Thinking Aloud in the Museum of Modern Art by Howard Hodgkin

Petersburg Press



Edition Size: 100

Sheet Size: 30 x 40 inches

Reference: Elizabeth Knowles, Howard Hodgkin: Prints 1977 to 1983, Tate Gallery, London 1985, no. 23 illustrated. Liesbeth Heenk, Howard Hodgkin Prints: A Catalogue Raisonné, Thames and Hudson, London 2003, no. 52 illustrated.


Condition: Pristine

Details — Click to read

Soft-ground etching on yellowish grey Hodgkinson hand made paper. Signed by the artist, dated 70, and numbered lower center in red crayon. Printed from the same plates as All Alone in the Museum of Modern Art. While All Alone features dark pools of hand coloring, the lighter image field of Thinking Aloud reveals how Hodgkin used his entire hand to create lines and textures.

This print depicts an abstracted scene, perhaps a window and a door, in Hodgkin’s signature painterly style. The expressive brush marks and fingerprints in this print are an example of the artist’s movement in the late 70s towards pronounced gestures.

Howard Hodgkin was introduced to the etching technique used in Thinking Aloud in the Museum of Modern Art at Petersburg Press, where this print was produced and where he would become a long-time collaborator. This technique allowed him to work fluidly and spontaneously, creating the moody interior scenes that mark Hodgkin’s work from the late 70s and early 80s.

Part of a series of four prints set in the Museum of Modern Art, New York (Late Afternoon, Early Evening, Thinking Aloud, and All Alone in the Museum of Modern Art). At earlier stages, these four prints were called by other titles: ‘Alone in the Museum of Modern Art’, ‘Not Quite Alone in the Museum of Modern Art’, “Inside the Museum of Modern Art’, ‘Talking about Modern Art’, and ‘Shadows in the Museum of Modern Art.’
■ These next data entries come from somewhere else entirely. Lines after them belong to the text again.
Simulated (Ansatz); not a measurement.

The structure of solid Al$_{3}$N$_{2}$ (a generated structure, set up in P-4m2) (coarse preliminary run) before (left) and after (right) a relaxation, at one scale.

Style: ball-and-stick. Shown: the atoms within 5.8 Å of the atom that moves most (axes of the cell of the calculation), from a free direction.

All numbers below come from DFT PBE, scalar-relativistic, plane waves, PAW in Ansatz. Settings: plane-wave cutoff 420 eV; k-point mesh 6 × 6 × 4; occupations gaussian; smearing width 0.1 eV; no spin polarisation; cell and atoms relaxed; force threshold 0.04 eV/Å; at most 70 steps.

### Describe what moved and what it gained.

Copies of this print are in the collections of Tate, London; Victoria and Albert Museum, London; and National Gallery of Australia, Canberra.


The Artist

Howard Hodgkin

British printmaker and painter Howard Hodgkin is most associated with the abstract style. Exhibiting his first works in 1962, he created continuously up to his death at age 84 in 2017. London-born Hodgkin studied at first Camberwell Art School and then the Bath Academy of Art. His first works used only a few colours and curved forms, though this evolved over time. Later pieces used brighter and bolder colours and forms and had a more immediate, spontaneous quality. His most famous work is a series of paintings of Venice, known as the ‘Venetian Views’. It shows the ancient watery city at various times of the day. ‘Venice Afternoon’ is seen as the exceptional work in the quartet. Its creation was achieved through a complex printing process which used many layers and an incredibly complex printing process to build up its colourful effect. It is now on display at the Yale Centre of British Art in New Haven, Connecticut, in the USA. Howard Hodgkin created an abstract screen print on paper called ‘Swimming’ for the London 2012 Olympics. He won premier art award the Turner Prize in 1985, was knighted in 1992 and awarded an honorary doctorate by the University of Oxford in 2000.